If you zoom out you can find many more examples. A bit further back, look at the Right's behavior throughout the Bush years - the Dixie Chicks are a perfect example of someone opposing the Right from within their own culture and being summarily "cancelled" for it.

More recently though, Kathy Griffin hasn't recovered from the Trump's severed head controversy.

I'd also like to point out that the type of cancelling and thought suppression the Right does is much more insidious than the Twitter mob, which has the attention span of about a week. The way the Right targets school boards at the local and State level to suppress any curricula which makes them uncomfortable is a huge, widespread problem. Countless teachers in America are legally forced to teach demonstrably false narratives about racism and slavery, as well as to present evolution and Creationism as "equally valid theories."

Comparing a comedian getting cancelled by the Left on Twitter (which rarely sticks; even Louis CK is doing gigs again) with the systematic miseducation of millions of kids based on demonstrably false narratives by the Right, I'd say the latter is much more harmful.

This seems to be a global issue affecting many democratic countries, although the way Republicans likewise target education is probably unique to the US.

An illiberal debate culture is taking root in the West, where certain positions may be publicly held only at great risk for one’s career. In academia, which is supposed to shape the thinking of future generations, this is nothing short of an inquisition. Read Anne Applebaum’a “The new puritans” for a detailed analysis of the situation in the US. Something similar is happening in the UK and Germany for example.

The idea that cancel culture isn't effective isn't limited to cancel culture by conservatives; many of the cancellations decried by conservatives seem ineffective too. Still, I wouldn't have wanted to be the person on the receiving end, and there have been a bunch nasty campaigns - including by conservatives.

But if cancel culture is synonymous with effective public harassment, then virtually every single non-trumpist republican is a victim. Various public servants related to voting and elections have told a few harrowing tales.

A quick bit of googling find a bunch of articles devoted to conservative cancel culture, e.g. https://edition.cnn.com/2020/07/07/politics/fact-check-trump..., https://www.salon.com/2021/05/01/conservatives-claim-to-hate..., https://www.vox.com/22384308/cancel-culture-free-speech-acco..., https://www.thenation.com/article/society/republicans-cancel...

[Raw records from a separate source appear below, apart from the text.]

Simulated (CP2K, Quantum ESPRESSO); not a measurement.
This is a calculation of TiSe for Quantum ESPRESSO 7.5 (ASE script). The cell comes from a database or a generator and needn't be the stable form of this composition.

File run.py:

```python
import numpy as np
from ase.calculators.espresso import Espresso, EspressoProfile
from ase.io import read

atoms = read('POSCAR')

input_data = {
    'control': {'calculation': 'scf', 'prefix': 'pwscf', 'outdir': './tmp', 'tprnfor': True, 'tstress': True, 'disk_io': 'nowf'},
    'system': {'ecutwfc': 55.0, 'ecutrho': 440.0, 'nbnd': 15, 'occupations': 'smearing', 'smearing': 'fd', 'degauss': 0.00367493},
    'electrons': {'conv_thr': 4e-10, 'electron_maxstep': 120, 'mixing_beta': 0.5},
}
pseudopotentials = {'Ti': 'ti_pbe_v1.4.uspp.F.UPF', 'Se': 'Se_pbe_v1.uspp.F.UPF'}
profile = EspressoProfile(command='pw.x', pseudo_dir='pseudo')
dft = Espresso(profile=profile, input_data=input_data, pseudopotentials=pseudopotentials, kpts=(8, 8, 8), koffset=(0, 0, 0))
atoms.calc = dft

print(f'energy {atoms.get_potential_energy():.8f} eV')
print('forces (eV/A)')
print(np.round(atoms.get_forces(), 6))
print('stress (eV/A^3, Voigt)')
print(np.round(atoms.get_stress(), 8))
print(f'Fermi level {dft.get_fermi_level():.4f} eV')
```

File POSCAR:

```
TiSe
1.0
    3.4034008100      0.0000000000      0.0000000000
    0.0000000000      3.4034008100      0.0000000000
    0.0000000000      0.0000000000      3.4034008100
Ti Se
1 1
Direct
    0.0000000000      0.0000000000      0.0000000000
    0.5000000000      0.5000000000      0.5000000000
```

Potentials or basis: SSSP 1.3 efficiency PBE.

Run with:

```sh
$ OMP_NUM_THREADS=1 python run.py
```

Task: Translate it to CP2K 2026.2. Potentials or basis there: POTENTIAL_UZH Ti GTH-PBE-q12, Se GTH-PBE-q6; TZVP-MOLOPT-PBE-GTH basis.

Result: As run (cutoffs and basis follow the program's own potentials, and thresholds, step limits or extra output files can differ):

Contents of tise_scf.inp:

And while cancel culture may typically be about retribution for perceived slights by the public (or a mob), if you take a slightly broader view and include any backlash against speaking out, well, then most whistleblowers unfortunately suffer consequences that qualify. Many whistleblowers are treated absolutely terribly, and some suffer really serious consequences - inflicted not just by liberals, corporations, or the politically agnostic, but also by conservatives. While this may be stretching the definition, the most reasonable criticism of cancel culture I've heard is that it stifles reasonable discourse, and from that perspective cancel culture and whistleblower punishments are in a similar ballpark.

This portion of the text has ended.